1

I have an SQLite DB in my application which is used to store temporal tasks data (events with "begin" and "end" timestamps). I need to optimize the query of tasks overlapping the given time window (including tasks partially or fully overlapping the window). Note that simple query of all tasks fully fitting in window works pretty fast, but since I need also get partially and fully overlapping tasks it's not exactly what I need. In example below I create table named "tasks" and complex index "tasks_index" by "begin" and "end" columns.

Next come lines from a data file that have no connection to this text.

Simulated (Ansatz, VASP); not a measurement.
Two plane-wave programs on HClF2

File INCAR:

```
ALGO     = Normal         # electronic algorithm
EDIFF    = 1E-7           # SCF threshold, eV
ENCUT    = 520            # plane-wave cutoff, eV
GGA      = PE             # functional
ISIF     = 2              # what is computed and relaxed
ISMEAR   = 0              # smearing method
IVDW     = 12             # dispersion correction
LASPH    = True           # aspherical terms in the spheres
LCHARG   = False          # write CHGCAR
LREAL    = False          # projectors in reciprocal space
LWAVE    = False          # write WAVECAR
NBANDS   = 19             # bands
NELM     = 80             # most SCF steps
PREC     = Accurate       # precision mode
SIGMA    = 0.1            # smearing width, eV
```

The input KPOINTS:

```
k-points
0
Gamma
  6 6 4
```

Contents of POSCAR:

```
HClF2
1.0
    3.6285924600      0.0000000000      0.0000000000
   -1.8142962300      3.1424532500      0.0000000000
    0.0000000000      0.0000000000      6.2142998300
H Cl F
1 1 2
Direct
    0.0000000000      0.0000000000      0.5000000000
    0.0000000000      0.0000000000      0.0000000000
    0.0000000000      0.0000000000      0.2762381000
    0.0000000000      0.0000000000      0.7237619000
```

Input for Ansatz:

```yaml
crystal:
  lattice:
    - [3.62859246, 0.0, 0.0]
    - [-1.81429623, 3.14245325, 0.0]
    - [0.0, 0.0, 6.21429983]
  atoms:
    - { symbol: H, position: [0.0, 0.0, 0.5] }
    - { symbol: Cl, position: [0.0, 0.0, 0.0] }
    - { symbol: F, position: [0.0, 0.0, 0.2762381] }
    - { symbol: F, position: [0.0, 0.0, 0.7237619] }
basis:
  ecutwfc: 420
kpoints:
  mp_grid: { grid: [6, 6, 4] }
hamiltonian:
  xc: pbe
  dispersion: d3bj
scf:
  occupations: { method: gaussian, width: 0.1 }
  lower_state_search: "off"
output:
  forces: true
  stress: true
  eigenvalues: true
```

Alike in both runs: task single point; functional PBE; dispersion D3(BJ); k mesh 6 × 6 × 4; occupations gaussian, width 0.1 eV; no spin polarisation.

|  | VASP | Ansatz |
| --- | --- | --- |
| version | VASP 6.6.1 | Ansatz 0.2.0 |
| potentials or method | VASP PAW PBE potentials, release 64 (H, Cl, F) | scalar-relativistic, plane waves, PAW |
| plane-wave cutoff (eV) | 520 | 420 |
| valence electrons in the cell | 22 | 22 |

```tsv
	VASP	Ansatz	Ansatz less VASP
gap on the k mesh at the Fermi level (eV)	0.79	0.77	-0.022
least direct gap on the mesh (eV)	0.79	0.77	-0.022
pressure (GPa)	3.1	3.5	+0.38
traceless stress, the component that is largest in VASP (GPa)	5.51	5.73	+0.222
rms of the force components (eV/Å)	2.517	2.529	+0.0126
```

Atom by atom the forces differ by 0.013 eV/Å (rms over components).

CREATE TABLE "tasks" ( "id" INTEGER NOT NULL PRIMARY KEY AUTOINCREMENT, "begin" BIGINT NOT NULL, "end" BIGINT NOT NULL )
CREATE INDEX "tasks_index" ON "tasks" ( "begin", "end" )

Tasks table:

----+-------+-------+
 id | begin | end   |
----+-------+-------+
 1  | 2     | 6     |
 2  | 9     | 14    |
 3  | 16    | 22    |
 4  | 24    | 28    |
 5  | 30    | 34    |
 6  | 36    | 42    |
 7  | 44    | 50    |
 8  | 9     | 27    |
 9  | 29    | 42    |
 10 | 4     | 47    |

Tasks on time-line:

   [-------------------10---------------------]
        [--------8--------] [-----9------]
 [-1-]  [--2-] [--3--] [-4-] [-5-] [--6--] [--7--]
----------(++++++++++++++++++++++++++)-------------->
          11                         21          time

Query with time window from 11 to 21:

SELECT id FROM tasks WHERE end > 11 AND begin < 21
Result: { 2, 3, 4, 5, 6, 8, 9, 10 }

NOTE: tasks 3-5 fully fitting in window, tasks 2, 6, 8, 9 partially overlapping with window and task 10 is fully overlapping the window

PROBLEM: I've noticed that when I have large amount of tasks (~7 millions) and query them using small window located close to the right end of timeline the query becomes extremely slow and it works slower as the window comes closer to the right end. Query plan shows that search of "tasks" is using "tasks_index" only partially using just "begin" column, while the rest of the query seems to be performed without using the index and becomes slow when first part of selection returns large set of data.

EXPLAIN QUERY PLAN
SELECT id FROM tasks WHERE end > 11 AND begin < 21
SEARCH TABLE tasks USING INDEX tasks_index (begin<?) - end is not used from index!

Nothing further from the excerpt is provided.